5) The Informer is one of the book's most interesting characters, universally despised by nearly everyone but Hemingway. Why is the author so charitable to the Informer? What does this character represent to Hemingway and to the others at camp? Is the information he gives Hemingway useful in any real way? Discuss Hemingway's observation that the Informer will "betray anyone betrayable" for money (38).
6) Hemingway says, "A writer of fiction is really a congenital liar who invents from his own knowledge or that of other men. I am a writer of fiction and so I am a liar too...I make the truth as I invent it truer than it would be" (100). In what way is Hemingway's fiction truer than real life? And if "the truth as [he] invents it is truer than it would be" then why does he call himself a liar? Is a writer of fiction ever obligated to tell the absolute truth? What does Hemingway mean when he says that "in Africa a thing is true at first light and a lie by noon?"
7) Hemingway refers to "having a conscience" about hunting. Is such a thing possible when you are hunting at least partly for sport? Is hunting more noble if you stick to the rules?
8) Reread Hemingway's description of the killing of Mary's lion (179), and the subsequent examination of his body. Does his rendering of the details glorify the violence, sadness, and ultimate indignity of the event — or the opposite? Compare it to the scene where Hemingway must put down his favorite horse, Old Kite (224). How does this description differ from his descriptions of hunting?
9) Does Mary appreciate how much danger she puts everyone in every day so that she can kill the lion? Why is she so melancholy after she accomplishes her goal? Is she truly disappointed in the way the hunt played out, or is she experiencing a predictable emotional letdown? Does she feel guilty for killing something so beautiful, or feel a true sadness at its destruction?
10) Hemingway laments throughout the narrative that Debba is "losing her impudence." What does he mean by this? Are the changes in Debba a result of her relationship with Hemingway? If Debba is a symbol of Hemingway's desire to truly be a part of Africa, then do the changes in Debba symbolize the changes outsiders like Hemingway are bringing to the land?
11) Debba and Mary are two starkly different women from different worlds. Compare Mary's Nairobi shopping excursion with Debba's shopping trip with Hemingway. What does each trip mean to each woman? How does their individual behavior and attitude express their inherent differences as people? How does Hemingway's love for Debba differ from his love for Mary? Is it possible to be in love with two people at once?
12) While reading True at First Light, it is difficult to know when Hemingway is telling the truth, and when he has fictionalized his story. By altering details and creating new stories, is he proving that writers have the power the blur the line between what is real and what is imaginary — and sometimes even rewrite history?
13) How does Hemingway use humor to get his point across in True at First Light? Was this book funnier than you expected it to be? How much of it is a parody of Hemingway himself?
14) Discuss Hemingways' choice to be in Kenya at this particular time, given the dangerous political situation. Did the looming danger in the region make the trip more exciting for them? Can you recall any scene where Hemingway himself displays violent tendencies? Does he ever exhibit the mercenary behavior plaguing the region at this time?
15) The Hemingways are in no hurry to leave Africa and go back to their "real world." What are they trying to escape? Is Hemingway hiding from his celebrity, which is mentioned only rarely by those in his hunting group? Both Mary and Hemingway say they wish they could stay in Africa forever. What's stopping them from doing just that?
16) Discuss how Hemingway's new "religion" scorns the organized religions of the world and the Christian missionaries at work in Africa. What are the requirements of his self-made faith? When asked to describe it, Hemingway says "we retain the best of various other sects and tribal law and customs. But we weld them into a whole that all can believe." How is this different from the organized religions he rejects?

Interviews

On Tuesday, July 13th, barnesandnoble.com welcomed Patrick Hemingway to discuss TRUE AT FIRST LIGHT.

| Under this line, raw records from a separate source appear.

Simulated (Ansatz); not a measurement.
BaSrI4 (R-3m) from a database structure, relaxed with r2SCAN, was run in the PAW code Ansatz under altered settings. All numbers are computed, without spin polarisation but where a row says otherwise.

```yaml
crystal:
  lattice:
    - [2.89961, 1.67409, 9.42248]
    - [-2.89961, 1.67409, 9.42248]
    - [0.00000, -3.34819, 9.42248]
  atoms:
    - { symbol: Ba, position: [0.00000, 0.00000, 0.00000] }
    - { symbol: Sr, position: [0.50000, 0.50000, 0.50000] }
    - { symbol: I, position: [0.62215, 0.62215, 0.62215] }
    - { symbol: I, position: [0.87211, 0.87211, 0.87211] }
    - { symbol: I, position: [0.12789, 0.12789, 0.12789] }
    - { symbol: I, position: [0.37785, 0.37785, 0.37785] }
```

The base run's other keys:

Moderator: Welcome, Patrick Hemingway! We are so pleased that you could join us to discuss your father's new book, TRUE AT FIRST LIGHT. How are you this evening?

Patrick Hemingway: I am very well, thank you.


Sarah from Vermont: Mr. Hemingway, can you walk us through the challenges of editing your father's book? I understand that your father began it in 1954 as a record of his African safari and that it grew to more than 800 pages.

Patrick Hemingway: I should mention that he actually worked on it in 1955. He was on the safari described in TRUE AT FIRST LIGHT in 1954. The principal challenge was executing exactly what the publisher wanted to do with it, which was to produce a commercial volume of anywhere from 200 to 300 pages and to put the manuscript in a uniform format. It was over 200,000 words, which would have resulted in, at minimum, a 400-page book, so the principal challenge was cutting it. Because the manuscript's organization was somewhat repetitious, it was possible to take out episodes that were repeated. By doing away with the connecting material, it was possible to shorten the manuscript without removing any of the story line. The other principal task was simply tidying up, because this was the first draft. Hemingway would refer to a character with a first name, and it was necessary to bring all the character names into a framework. (The main character was always referred to with the same name.) This was one of the things that was very easy for me to do. I was very familiar with the material that inspired the book, so it was not too difficult for me to figure out what Hemingway would have wanted to do. I think actually cutting it did improve it, and I think Hemingway would have done the same with it.


Charles Baker from Dallas, TX: So much is written about your father's very active life -- fishing, hunting, and so forth -- but not so much about the time he spent writing. What do you remember of your father's writing habits when you were a boy?

Patrick Hemingway: Well, his writing habits have been described as working in the morning, standing up to write, and being very conscientious to write everyday, at least something. I do not think that what I saw would alter that description except that he did not stand up as much, especially when he was working on a serious work of fiction. He definitely sat down. Professional writers have to discipline themselves, so it was very much part of his self-discipline for him to work every day.


Marcus Rally from Princeton, NJ: Hemingway is credited for doing more to change the style of English prose than any other writer in the 20th century. How do you weigh his influence? What effect did he have?

Patrick Hemingway: I would hope that his effect on 20th-century literature would be a little more significant than just style. He did use a stripped-down style in comparison to say, Henry James, but Hemingway could also write quite long sentences. I think it is the content that he wrote that is important. His citation for the Nobel Prize says nothing about his style. It says that he "held up the hard features of the age."


Henry from Dallas, TX: How did the TRUE AT FIRST LIGHT project originate? Was the novel an undiscovered manuscript that you recently discovered?

Patrick Hemingway: No, it was not an undiscovered manuscript. It was part of several manuscripts that his widow Mary Hemingway was able to take away from their home in Cuba with permission from both President Kennedy and Fidel Castro at the time. These manuscripts were known to his publisher from 1962 onward. The order that they were taken up to be published was the choice of Mary, working with his traditional publisher, Scribner. It was only after Mary's death that anyone else had anything to do with the posthumous publishing. This is actually the only posthumous work that was not done under her watch, so to speak.


Greg from Westchester, NY: I understand that you accompanied your father on the safari depicted in TRUE AT FIRST LIGHT. What are some of your strongest memories from that trip? Is it still vivid to you?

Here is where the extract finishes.